When I started out in real estate more than a decade ago, I remember one of the "Big Girl" agents telling me she wouldn't put a buyer in the car if they weren't pre-approved. I thought that was harsh and a bit self-serving but it didn't take me long before I knew why.
Now I like shopping, and I know I may have the best luck looking for a great LBD if I have no immediate need for one, but I know my budget and my credit card limits. Even though clients often like to look at houses when they don't think they're ready to move, when it's time to get serious they absolutely must know where they stand.
As a potential home buyer, one of your first calls should be to a lender (if you need help, call your Realtor, she'll have a few to recommend). If you want to be considered for that dream home, you've got to deliver a solid package to the seller in Denver's highly competitive real estate market.
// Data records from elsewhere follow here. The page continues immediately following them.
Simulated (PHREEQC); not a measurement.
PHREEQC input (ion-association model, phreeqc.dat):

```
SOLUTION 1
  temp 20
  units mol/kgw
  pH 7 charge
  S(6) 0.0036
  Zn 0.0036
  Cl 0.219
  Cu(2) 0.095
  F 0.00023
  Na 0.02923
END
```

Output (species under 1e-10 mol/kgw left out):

Pre-Approval vs Pre-Qualification -what's the difference? Although the terms sound similar, one has power, the other doesn't. In a nutshell, the difference between being "pre-approved" and "pre-qualified" is as follows:
A Mortgage Pre-qualification is a determination about whether the prospective applicant will most likely qualify for a loan within the lender's current programs and indicates the amount of loan the buyer may be approved for. The pre-qualification is simply an estimate of your borrowing power so that you don't waste your time shopping for homes that are out of your qualification price-point or your payment comfort zone.
A Mortgage Pre-approval is a much more formal process. Buyers will have completed a loan application, supplied their income data, W2's, bank statements, and assets. The lender will also run your credit report and perhaps run the application through an automated underwriting process. With a pre-approval, your lender has done the work up front and can write your pre-approval with some certainty that you will qualify for a loan in a specific price range. For sellers presented with multiple offers, a buyer with a less secure pre-qualification letter may have their offer relegated to the bottom of the stack. Stronger offers get serious consideration so if the seller believes a buyer has gone through the trouble to spend time providing a good lender with the requisite information they know they are
a.) serious, and b.) the transaction is more likely to close smoothly.
Per the Federal Reserve's definition, a mortgage pre-approval is a written commitment that's issued by a lender following a comprehensive analysis of their overall creditworthiness. A pre-approval includes such factors as verification of income, verification of employment, available financial resources, as well as the evaluation of other areas typical of a credit evaluation process.
The loan will still have conditions to be met before it clears underwriting and funds for a purchase. Such as:
1. The identification by the buyers of a suitable property.
2. Continued creditworthiness, meaning there is no material change in the applicant's credit score or debt-to-income ratio before closing (like... don't go buy a car).
3. Additional terms and conditions may apply, things related to the transaction rather than the buyer. A clean title and acceptable title insurance binder is key and some types of loans require a home inspection, and of course, the appraisal.
The Pre-approval letter is about three steps closer to the underwriting process, and that makes your seller feel secure. As a Realtor, I work with both buyers and sellers. It's in my client's interest to get pre-approved with a reputable lender before we start the process... just like the "Big Girls" do. It's not just a matter of being efficient with our time, it's that in our super-heated Denver market, we may go power shopping on Saturday and need to get an offer in as soon as possible so as not to miss the window of opportunity. If your lender is skiing or spending the day on the golf course, it adds pressure trying to track him or her down. Submitting an offer without a lender letter weakens your position when your offer is on the table along with five others.
In representing my sellers, I want to know that the buyer has taken the time to meet with a lender and has begun the process. Since nothing is certain in the real estate transaction, it's good practice to mitigate unnecessary risk.
Neither pre-qualification or pre-approval letters are absolute, iron-clad loan commitments. Lenders and underwriters examine the file and circumstances can change from contract to close: buyer can lose their job, misrepresented something on the application (knowingly or not) or left out some pertinent information like a pending divorce. It is a fluid process. Sitting down with a lender before you begin will help you time out your purchase. They will introduce you to the different options you have as a borrower, explain types of loans and work with you to find the program that works best for you. A lender meeting can also be helpful in finding any dings on your credit, reporting errors, or outstanding parking tickets that have gone to collections that you forgot all about. Planning your biggest purchase, your planning is key and though there are no guarantees, the process goes much more smoothly once you're pre-approved.